Few filmmakers are as enigmatic and revered as Hayao Miyazaki, the powerhouse animator behind Studio Ghibli films such as “My Neighbor Totoro” (1988), “Spirited Away” (2001) and, most recently, “The Boy and the Heron” (2023). Equally rare is the level of access documentary filmmaker Kaku Arakawa has had to this anime icon over the past two decades.
Arakawa’s latest work, “Hayao Miyazaki and the Heron,” is his fourth documentary centered on Studio Ghibli and the man behind it, and it offers an unflinching and intimate look at Miyazaki as the now-octogenarian auteur grapples with his legacy, personal mortality and the herculean challenge of creating a masterpiece that could very well be his swan song.
First aired by national broadcaster NHK in 2023 and re-edited for its Cannes premiere last year, “Hayao Miyazaki and the Heron” is currently available to audiences outside of Japan on streaming services such as Max, Amazon Prime and Netflix.
In a candid conversation with The Japan Times at NHK’s headquarters in Shibuya Ward, Arakawa delves into his many years of documenting Miyazaki, their evolving relationship and the balance required to portray the vulnerable genius — a man as flawed and human as he is an unparalleled artist.
Reflecting on his initial encounter with Miyazaki, Arakawa explains how their relationship began in 2005 when he was filming Toshio Suzuki, Studio Ghibli’s producer, for a project about the goings-on behind the scenes of the production of “Ponyo” — a film about a goldfish who wants to be human.
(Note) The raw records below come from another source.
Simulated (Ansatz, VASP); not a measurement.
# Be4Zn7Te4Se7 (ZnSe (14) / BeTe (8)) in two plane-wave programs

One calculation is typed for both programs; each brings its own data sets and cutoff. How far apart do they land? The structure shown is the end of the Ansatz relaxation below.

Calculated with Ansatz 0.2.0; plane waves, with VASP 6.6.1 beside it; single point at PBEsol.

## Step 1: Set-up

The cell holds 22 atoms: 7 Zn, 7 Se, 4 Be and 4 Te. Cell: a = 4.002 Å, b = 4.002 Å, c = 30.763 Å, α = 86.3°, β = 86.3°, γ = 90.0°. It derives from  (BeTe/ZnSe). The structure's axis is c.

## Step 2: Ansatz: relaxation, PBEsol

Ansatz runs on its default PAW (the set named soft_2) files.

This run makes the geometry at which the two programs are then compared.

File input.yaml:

“At the time, there was tension between Miyazaki and Suzuki due to creative disagreements,” Arakawa says. Suzuki was temporarily avoiding Miyazaki, but a chance encounter between Arakawa and Miyazaki sparked an enriching conversation.
Arakawa recalls how Miyazaki suddenly asked him, "What does it look like when the tide rises in the sea?" That unassuming desire to understand the world in its smallest details drew the documentarian into Miyazaki’s creative process. Though this interaction ignited their decades-long collaboration, Arakawa humbly claims that he still doesn’t know what Miyazaki initially liked about him.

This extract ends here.